At that time I made a couple of predictions about the podcast, which have since come true.

My first prediction was “plot” driven—with plot in quotes because this is actually a real-life murder, not a prime time procedural. (It’s also WAY more provocative than the average prime time procedural.) I said that the story Serial’s Sarah Koenig is telling would evolve as people familiar with and/or involved in the case hear the podcast and reach out to her with their input. Sure enough, in episode #9, this happened.

A former classmate of the then-teenagers involved in the case contacted Koenig to refute, with confidence, the prosecutor’s timeline for the murder. This “witness” coming forward was a direct result of her hearing the podcast and wanted to contribute some information she believed Koenig (and the police) didn’t already have.

For the man who sits in jail convicted of murder, Adnan Sayed, it’s not clear whether these out of court testimonies 15 years later will ultimately help or hurt his case, but I suppose they can’t make things much worse for him.

(I also recently came across an article about the complicated ethics of Serial that’s definitely worth a read for fans–even if, like me, you disagree with it.)

The second prediction I made was about the business side of Serial. Serial is a free podcast whose first season has been funded by This American Life, a syndicated public radio show that relies on donations and scant advertising partners (Mail Kimp, anyone?) to keep itself on the air. (Serial is a spin-off of This American Life and debuted its pilot episode on TAL.)

I predicted/suggested that Serial would/should charge something—anything!—for downloads of its episodes. What better time to do it than now, when Serial is the #1 podcast on iTunes? People are clearly into the show, and the mainstream media (plus my blog!) is taking notice.

But rather than charging for episode downloads–now that they have us completely at the mercy of Sarah Koenig’s storytelling (including those bits and pieces she undoubtedly knows but has yet to share)–Serial is doing what public radio usually does: they have asked, rather than required, listeners to contribute money to fund a second season of the show. The suggested donation is $10, which can be done by simply texting SERIAL to 25383.

With the constant debates about how much is too much to pay for content—the cable bundle debate in particular—I think $10 to help fund a show of Serial’s quality is a steal. So far I’ve listened to about five hours of Serial content (all nine episodes of the show) and Koenig has yet to set a final end date or number of episodes for season 1.

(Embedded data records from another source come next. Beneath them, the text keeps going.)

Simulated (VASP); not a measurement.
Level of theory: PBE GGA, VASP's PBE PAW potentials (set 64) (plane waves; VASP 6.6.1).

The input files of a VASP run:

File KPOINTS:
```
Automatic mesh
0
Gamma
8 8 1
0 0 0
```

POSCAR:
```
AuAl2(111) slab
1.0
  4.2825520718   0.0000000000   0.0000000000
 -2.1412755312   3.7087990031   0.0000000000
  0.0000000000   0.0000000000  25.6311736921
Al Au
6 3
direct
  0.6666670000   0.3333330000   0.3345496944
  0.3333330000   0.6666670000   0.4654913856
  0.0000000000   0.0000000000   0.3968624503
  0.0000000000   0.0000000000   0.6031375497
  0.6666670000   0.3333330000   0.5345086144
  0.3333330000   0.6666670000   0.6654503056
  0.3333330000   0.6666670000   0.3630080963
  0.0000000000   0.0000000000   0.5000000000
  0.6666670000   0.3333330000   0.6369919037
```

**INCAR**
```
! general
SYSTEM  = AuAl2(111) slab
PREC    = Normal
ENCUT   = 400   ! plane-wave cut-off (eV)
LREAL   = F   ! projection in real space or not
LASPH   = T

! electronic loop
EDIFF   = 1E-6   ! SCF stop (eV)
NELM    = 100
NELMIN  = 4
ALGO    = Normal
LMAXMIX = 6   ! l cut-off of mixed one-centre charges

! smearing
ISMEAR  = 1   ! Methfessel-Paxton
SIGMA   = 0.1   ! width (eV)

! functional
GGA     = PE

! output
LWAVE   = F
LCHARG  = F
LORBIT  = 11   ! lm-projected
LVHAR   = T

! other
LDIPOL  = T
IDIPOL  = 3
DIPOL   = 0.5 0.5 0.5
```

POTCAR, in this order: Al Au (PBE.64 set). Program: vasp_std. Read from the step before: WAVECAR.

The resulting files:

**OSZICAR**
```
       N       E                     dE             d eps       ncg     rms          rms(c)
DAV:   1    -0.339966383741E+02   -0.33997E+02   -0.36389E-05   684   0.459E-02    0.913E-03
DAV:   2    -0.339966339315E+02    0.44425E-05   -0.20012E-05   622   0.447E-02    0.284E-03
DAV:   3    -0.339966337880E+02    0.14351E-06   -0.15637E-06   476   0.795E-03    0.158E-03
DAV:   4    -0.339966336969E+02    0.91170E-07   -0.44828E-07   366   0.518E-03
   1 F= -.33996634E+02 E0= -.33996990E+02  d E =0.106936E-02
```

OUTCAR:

Last year I opted not to give money to Zach Braff’s Kickstarter campaign to fund his movie I Wish I Was Here, which was eventually funded without me and made into a pretty good movie. The basis for my decision was that it isn’t my job as the potential consumer to fund the making of creative endeavor such as a film; instead it’s my job to decide, based on trailers, reviews, as well as the creator’s previous body of work (in this case one of my favorite films, Garden State, whether to pay to see the film once it’s made. And that’s what I did.

Serial has given us nine free episodes. Fans have heard enough to know just how good it is. Now it’s on us, by donating a few bucks, to see how good it can be in season two.

Are you a fan of the show? Do you plan to help fund a second season of Serial? Why or why not?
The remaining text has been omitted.